A police officer was fatally shot and another wounded in Serbia near the western town of Loznica, around midnight, on July 18. The alleged gunman was Faton Hajrizi, an ethnic Albanian from the neighboring country and former Serbian province of Kosovo. The two officers apparently pulled Hajrizi over at a checkpoint in Lipnički Šor (which lies along the border with neighboring Bosnia & Herzegovina) while he was riding in a Mercedes-Benz along with another person, before Hajrizi exited the vehicle and began firing a handgun, hitting a 34-year-old officer in the chest and his partner in the shoulder, according to Serbian authorities.

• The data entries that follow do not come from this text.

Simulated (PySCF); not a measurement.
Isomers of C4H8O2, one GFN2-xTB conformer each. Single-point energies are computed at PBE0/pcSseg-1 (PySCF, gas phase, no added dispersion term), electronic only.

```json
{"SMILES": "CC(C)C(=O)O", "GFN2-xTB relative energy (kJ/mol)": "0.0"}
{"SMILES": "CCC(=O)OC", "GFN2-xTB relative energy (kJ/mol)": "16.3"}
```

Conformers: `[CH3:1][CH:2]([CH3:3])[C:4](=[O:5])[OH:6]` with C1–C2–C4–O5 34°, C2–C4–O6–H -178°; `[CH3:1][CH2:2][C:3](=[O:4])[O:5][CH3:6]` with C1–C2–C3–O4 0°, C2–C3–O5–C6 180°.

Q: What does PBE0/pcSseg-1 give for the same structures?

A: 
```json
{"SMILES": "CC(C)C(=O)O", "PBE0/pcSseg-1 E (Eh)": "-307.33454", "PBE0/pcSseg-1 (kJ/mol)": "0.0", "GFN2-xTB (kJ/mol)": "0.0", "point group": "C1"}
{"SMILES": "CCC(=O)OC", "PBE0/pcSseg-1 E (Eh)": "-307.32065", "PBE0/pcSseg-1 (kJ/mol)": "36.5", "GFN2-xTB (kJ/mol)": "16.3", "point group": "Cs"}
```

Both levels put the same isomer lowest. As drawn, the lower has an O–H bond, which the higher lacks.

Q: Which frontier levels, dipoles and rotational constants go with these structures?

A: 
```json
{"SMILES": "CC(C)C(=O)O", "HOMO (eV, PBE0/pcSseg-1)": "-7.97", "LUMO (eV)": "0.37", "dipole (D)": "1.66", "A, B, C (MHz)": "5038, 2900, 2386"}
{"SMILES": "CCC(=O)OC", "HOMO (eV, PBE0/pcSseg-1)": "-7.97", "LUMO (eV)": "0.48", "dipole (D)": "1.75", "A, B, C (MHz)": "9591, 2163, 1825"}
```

A manhunt then ensued which included the assistance of Serbia’s counter-terrorism unit. According to Serbia’s Ministry of Interior, police finally caught up with Hajrizi, still in the vicinity, and a brief gunfight ensued before the latter was “liquidated”—as they put it. Pictures appeared on social media of what is allegedly Hajrizi’s body, along with a handgun. Serbia’s government describes the checkpoint shooting as a terrorist attack and Hajrizi as an “inveterate criminal”.
The person who had been driving Hajrizi was arrested, along with a couple of “Serbian nationality”. When police searched the vehicle, they found a passport from Kosovo and an identification card from Germany belonging to Faton’s younger brother, Artan, initially leading them to misidentify the shooter. Serbian officials believe that Faton stole his brother’s documents after escaping from Smrekovnica prison in Kosovo—his ninth escape—about ten days prior to the shooting. He had been serving a 27-year sentence for killing a Russian peacekeeper in Kosovo when he was just 15 years old.
Rather brazenly, and according to his own brother, Faton traveled to Germany very briefly after his escape, which is when he stole Artan’s documents from his residence before disappearing. Serbian authorities believe he traveled back to the Presevo Valley in the south of Serbia, and they are seeking his brother’s extradition from Germany for allegedly aiding the fugitive.
Faton was barely a teenager during Kosovo’s devastating 1998-1999 war with Serbia, which killed some 13,000 people. The war pitted a ragtag group of ethnic-Albanian guerrillas, known as the Kosovo Liberation Army (KLA, or UÇK in the Albanian language of Shqip), against what remained of a dramatically diminished Yugoslavia, following a minor conflict with Slovenia and two serious and often intertwined wars with Croatia and Bosnia, then finally the peaceful secession of Macedonia.
As an adult, Faton Hajrizi is widely accepted to have been a major KLA sympathizer by both Serbs and Albanians familiar with this story, and there has been speculation that he might have even had a guerrilla affiliation with the group prior to Kosovo’s declaration of independence in 2008 (presumably either before his arrest in 2000 or during one of his several prison escapes), though these claims remain difficult to confirm.
The Russian peacekeeper he shot was a soldier attached to the greater NATO-led KFOR mission following the end of hostilities in the country, which, as legend has it, happened after Faton took his own rifle from him. (It is worth noting that Russian foreign policy heavily favored Belgrade both before and after the war.)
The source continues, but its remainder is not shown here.